I want to get back to talking about writing and creation specifics off and on. I get that I may not have as much credentials as Stephen King or JK Rowling, but at the same time, sometimes I think it helps to hear what people are dealing with and their take on different parts of the process. Like anything else, I hope you know that your journey is just that: Yours. It is specific to you and things will change as the world and businesses in them change. There’s no way to draw a direct map from A to B, no elusive magic that will suddenly zap you in the butt if you want it bad enough or happen onto the right place at the right time. It’s work and a little luck and paying attention.
Beyond that, though, I think there is an ingredient that we don’t talk enough about.
Ten million years ago, I was writing original fiction in secret while still keeping an eye on fanfic lists. This will probably forever be a guilty pleasure of mine off and on, but at the time it was a way to have friends with similar interests when being a girl with geek interests wasn’t a great thing. It still isn’t looked at as a great thing to be, but that’s another post, entirely.

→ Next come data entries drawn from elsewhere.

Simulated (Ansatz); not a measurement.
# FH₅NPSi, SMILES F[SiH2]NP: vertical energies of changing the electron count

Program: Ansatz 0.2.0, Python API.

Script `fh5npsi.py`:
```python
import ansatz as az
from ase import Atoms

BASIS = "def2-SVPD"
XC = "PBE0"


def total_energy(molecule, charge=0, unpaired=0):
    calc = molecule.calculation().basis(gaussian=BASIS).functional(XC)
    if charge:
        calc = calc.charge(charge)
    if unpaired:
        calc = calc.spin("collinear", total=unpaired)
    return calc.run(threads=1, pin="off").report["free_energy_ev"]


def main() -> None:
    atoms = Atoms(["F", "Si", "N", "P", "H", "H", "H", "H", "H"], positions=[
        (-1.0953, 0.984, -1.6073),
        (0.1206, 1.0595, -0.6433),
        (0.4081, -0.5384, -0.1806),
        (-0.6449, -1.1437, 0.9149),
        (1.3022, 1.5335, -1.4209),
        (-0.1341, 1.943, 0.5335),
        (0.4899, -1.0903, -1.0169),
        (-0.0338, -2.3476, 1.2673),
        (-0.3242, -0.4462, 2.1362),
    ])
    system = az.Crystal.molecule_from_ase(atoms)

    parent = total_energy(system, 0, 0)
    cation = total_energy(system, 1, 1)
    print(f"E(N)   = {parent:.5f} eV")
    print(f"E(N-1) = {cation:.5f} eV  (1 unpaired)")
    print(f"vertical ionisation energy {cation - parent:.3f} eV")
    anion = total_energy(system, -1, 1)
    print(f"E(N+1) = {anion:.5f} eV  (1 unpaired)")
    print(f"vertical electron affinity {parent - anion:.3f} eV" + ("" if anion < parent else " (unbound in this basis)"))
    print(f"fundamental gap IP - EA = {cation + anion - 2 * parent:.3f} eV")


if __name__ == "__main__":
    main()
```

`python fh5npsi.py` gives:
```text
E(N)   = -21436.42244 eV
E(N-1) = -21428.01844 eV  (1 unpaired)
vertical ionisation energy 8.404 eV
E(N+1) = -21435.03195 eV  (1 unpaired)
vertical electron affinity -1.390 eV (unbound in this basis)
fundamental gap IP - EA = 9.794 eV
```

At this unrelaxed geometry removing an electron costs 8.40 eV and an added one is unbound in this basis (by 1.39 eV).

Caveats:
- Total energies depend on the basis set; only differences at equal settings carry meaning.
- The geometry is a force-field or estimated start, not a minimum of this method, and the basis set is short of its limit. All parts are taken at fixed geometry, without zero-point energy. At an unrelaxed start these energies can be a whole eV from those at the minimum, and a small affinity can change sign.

A long-time friend was a sounding board to a lot of off the wall ideas I was flinging at her, a lot of which involved a lot of intricate mythos and legends that I’d either need to warp or reinvent or whatever. These days, that’s my life, but back then? It felt like I was staring up at a million foot cliff with no rope. She was able to help me fill in a lot of the blanks with obscure Celtic legends, but suggested I hit up a friend of hers who was doing some amazeballs work at the time. Not only was he behind some of fandom’s up and coming events, but he was working at a graphic novel company, as well. I knew better than to outright hit anyone up for an opportunity, and this was long before I even had enough of a concept to pitch anything or would dare to do that anyway. These days, that’s a lunch conversation. I emailed him explaining how I got his address, our mutual friend, and the big fat impossible wall I was facing.
I don’t have the email anymore, but the sentiment still very much rings true. His reply was incredibly nice and he said it sounded like an intriguing idea, an intriguing world, and he agreed I still had some work to go.
I don’t know what I had been asking for or what I was expecting, but the womp-womp sound effect would perfectly describe my mood upon reading that.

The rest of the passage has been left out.